And once you start looking at the recipes, you’ll want to get in the kitchen. Truffle pie, cashew custard tart, pineapple and mango empanadas, plum crostata, salted caramel ice cream pie … hungry yet? I am. There’s even a recipe for buttermilk pie, which I’m curious to know if it will yield a pie like the ones prepared by Lisa Donovan at Husk Nashville. And there are recipes for knishes and pasties, hand pies, shepherd’s pies, pot pies and quiches tucked into chapters among the many sweet pies. But this isn’t just a book for novices; the author has helpfully separated the more basic technique portions of the book into a sort of reference section so that experienced pie-makers can get right to the good stuff.

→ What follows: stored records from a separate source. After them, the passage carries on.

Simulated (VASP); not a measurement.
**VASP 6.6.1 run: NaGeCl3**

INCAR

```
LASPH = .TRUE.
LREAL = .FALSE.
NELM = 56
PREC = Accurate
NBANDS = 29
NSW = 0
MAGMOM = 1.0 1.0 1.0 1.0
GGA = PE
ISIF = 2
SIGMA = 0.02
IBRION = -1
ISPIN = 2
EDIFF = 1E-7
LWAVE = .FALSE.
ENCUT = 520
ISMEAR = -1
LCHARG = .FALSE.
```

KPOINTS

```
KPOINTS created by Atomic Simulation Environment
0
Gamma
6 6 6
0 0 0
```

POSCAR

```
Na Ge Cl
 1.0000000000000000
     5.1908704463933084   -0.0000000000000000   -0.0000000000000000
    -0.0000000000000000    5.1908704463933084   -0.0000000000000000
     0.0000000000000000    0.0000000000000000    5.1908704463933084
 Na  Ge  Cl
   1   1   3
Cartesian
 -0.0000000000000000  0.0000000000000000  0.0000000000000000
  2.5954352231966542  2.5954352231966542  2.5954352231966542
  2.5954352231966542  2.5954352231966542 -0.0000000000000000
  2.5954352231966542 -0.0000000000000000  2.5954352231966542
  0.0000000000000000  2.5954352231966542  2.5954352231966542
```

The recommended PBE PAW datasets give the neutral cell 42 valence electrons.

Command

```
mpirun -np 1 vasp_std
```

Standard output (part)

So, if you’re looking to challenge yourself with pie and/or expand your repertoire, this is the book for you. And I will happily serve as your taste-tester.
They promise plenty of AC, since after all, there's ice under that floor ... plus no portable bathrooms! Included in the festival ticket purchase will be a ticket to a future Preds hockey game, and every attendee will have the chance to vote for their favorite brewery. The winning brewery will win the opportunity to have their beer poured at three home Preds games in November.
Here's the skinny on the ticket options:
Tickets are just $50 for general admission and include entry into the beer festival, a souvenir glass, unlimited tastings and a voucher for an Upper Bowl ticket to a Monday-Thursday Predators pre-season or regular season home game in September or October (excludes Opening Night).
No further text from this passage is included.